SAM Data Handling System

 http://www-d0.fnal.gov/~lueking/sam/cpb_report_20011015.ppt
 
 

Databases

Simulation

Simulation Status (Oct. 2001)
============================

In general, we met the Oct. 15 dead line for p11.
That means, all major features for p11 of
generators/d0gstar/d0sim/d0raw2sim/d0trigsim programs
are in cvs already. After this week's test release,
we will start to test and fix bugs.

Generators:
-----------
 Ia Iashvili has added code to MCpythia to better
 handle parton information and that MCSingle.x can
 be run in conjunction with MCisagen.x to handle
 single particle generation with decays (like tau's
 or B's).

Dogstar:
--------
 No change in d0gstar from p10 release, except for
 a printHit method was added for event dump in
 every SimXXXHitChunk.

 d0gstar simulates hits for all detectors in Dzero.
 Both calorimeter plate level geometry and mixture
 geometry are supported. It uses the new 3D filed
 map, as default. There is no known bug.

D0Raw2Sim:
----------
 In order to get more realistic simulation for MC
 events, we designed the D0Raw2Sim program, which
 converts the real raw data into a pseudo-SimChunk
 for every subdetector, so that in D0Sim can merge
 real zero-bias data with the MC events.

 D0Raw2Sim is planned for p11 production release.
 It has been in cvs for a while. D0Raw2Sim has code
 for all subdetector packages and runs without crashing.
 A problems was introduced with smt data trying to
 access database. This is fixed in cvs now.
 D0Raw2Sim has been tested with MC events only.
 It runs without crashing but when D0Sim tries
 to use the output it crashes in smt, cft and fps.

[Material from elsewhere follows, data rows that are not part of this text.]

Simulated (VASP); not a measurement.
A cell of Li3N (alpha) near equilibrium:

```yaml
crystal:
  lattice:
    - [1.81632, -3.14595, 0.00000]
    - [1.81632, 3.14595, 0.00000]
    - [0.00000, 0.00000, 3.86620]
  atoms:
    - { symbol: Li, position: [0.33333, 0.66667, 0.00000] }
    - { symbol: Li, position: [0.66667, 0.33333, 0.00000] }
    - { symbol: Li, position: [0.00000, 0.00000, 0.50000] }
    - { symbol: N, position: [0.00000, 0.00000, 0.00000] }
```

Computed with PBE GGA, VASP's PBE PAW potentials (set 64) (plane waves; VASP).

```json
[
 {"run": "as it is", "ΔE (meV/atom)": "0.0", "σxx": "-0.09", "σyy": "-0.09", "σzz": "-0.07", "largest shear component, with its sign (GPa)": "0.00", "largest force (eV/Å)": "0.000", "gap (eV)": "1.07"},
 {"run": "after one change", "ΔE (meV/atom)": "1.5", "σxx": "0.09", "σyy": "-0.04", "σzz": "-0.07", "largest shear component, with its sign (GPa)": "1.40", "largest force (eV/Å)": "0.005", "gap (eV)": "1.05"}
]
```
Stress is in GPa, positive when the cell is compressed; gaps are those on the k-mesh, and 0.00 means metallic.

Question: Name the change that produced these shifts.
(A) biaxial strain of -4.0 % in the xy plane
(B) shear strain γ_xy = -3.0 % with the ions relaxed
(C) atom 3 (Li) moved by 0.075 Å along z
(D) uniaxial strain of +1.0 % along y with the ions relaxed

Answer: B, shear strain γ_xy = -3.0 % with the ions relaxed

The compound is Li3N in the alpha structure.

 We could not test it on the real zero-bias data,
 because the only zero-bias runs we got are having
 problems with smt data. We need to have a good
 zero-bias run to test D0Raw2Sim.

D0Sim:
------
 D0Sim runs fine with plate and mixture MC. A lot of
 efforts put in understanding the difference between
 plate and mixture MC events. So far, all differences
 are as we expected. The plate MC in p10 can be
 officially used by the remote farms for the physics
 group's needs.
 Packages have code to handle merging with real zero
 bias data, but we need good zero-bias runs to test it.

PMCS:
-----
 pmcs is suffering from a severe lack of manpower.
 however, despite this, Elemer and Zhong Min have
 managed to add new tracking code, many bugs have
 been fixed, and chunk output now works for all particles.
 several things are still needed:
   1) good jet smearing
   2) good met smearing
   3) lots of plots verifying performance
   4) good way to easily do pileup
   5) interface to old CMS generator
 sarah has 3 new students, and maybe they can get this done?

TrigSim:
--------
 Production releases from p10.02.00 onward are certified (run without
crashes). Some files are known to produce floating point exceptions which
appear in L3 tracking, this is being investigated. The error rate among
tested files is less than 5% (ie. less than 5 files in 100 have at least
one event that trigsim doesn't like).

 Recent system-wide efforts have concentrated on packing/unpacking real
data (L1), configuration of all three trigger levels via coor-generated
config files (coor inputs from triggerDB), integration of the user
interface into the d0tools package and integration with the new runtime
environment being developed for D0 executables. Of course many individual
processors, tools and filters have been upgraded in the last month as well
but this is too much to detail.